Existing home sales were down 0.4% on the month to an annualized pace of 4.60 million units. This was right in line with expectations.
February's pace of sales was the lowest since July 2012.
This compares with a 5.1% fall to 4.62 million units in January. The severe winter has weighed on housing data.
The median price for existing homes was up 9.1% from a year ago to $189,000.
"We had ongoing unusual weather disruptions across much of the country last month, with the continuing frictions of constrained inventory, restrictive mortgage lending standards and housing affordability less favorable than a year ago," Lawrence Yun, NAR chief economist said in a press release.
He does however think as the job market improves and delayed transactions get resolved home sales should pick up modestly through this year.
"The underlying trend in existing home sales was clearly downwards long before the severe weather set in, but it seems reasonable to think that at least some of the drop in the past three months reflects the severe winter and will reverse," according to Ian Shepherdson, chief economist at Pantheon Macroeconomics.
"Whether that will be enough to generate an increase in activity is another question, though, given that mortgage demand continues to fall."
Here's a look at the regional breakdown:
- In the Northeast, existing home sales were down 11.3% to an annual rate of 560,000 units, and were down 8.2% from a year ago.

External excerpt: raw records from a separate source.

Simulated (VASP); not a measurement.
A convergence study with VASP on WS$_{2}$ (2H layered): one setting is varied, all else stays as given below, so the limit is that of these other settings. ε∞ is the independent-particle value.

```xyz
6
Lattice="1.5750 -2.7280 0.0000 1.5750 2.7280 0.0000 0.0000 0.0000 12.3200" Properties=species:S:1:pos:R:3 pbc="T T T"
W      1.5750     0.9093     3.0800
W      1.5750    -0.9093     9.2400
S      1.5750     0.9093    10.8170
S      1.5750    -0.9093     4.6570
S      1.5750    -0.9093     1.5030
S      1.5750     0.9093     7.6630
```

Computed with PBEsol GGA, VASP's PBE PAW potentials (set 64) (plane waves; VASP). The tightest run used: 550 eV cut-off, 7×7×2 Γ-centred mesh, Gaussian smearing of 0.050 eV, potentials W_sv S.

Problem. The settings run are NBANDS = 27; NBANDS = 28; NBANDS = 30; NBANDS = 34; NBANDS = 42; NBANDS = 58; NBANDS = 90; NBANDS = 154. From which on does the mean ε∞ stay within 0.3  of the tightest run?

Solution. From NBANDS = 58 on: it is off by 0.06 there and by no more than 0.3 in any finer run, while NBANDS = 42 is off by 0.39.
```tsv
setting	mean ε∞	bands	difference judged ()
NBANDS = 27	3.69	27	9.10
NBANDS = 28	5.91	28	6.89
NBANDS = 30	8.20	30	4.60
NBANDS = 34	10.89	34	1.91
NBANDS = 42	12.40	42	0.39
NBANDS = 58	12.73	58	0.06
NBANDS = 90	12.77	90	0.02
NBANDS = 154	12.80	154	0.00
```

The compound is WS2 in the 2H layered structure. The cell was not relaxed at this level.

- In the Midwest, existing home sales were down 3.8% to an annual pace of 1.00 million, and down 12.3% from a year ago.
- In the South, existing home sales were down 1.5% to an annual rate of 1.98 million, and were down 0.5% from a year ago.
- In the west, they bucked the trend and were up 5.9% to 1.07 million units, and were up 10.1% from a year ago.
Pending home sales, considered a leading indicator for future existing home sales, finally ticked up modestly in January but had been down for some time.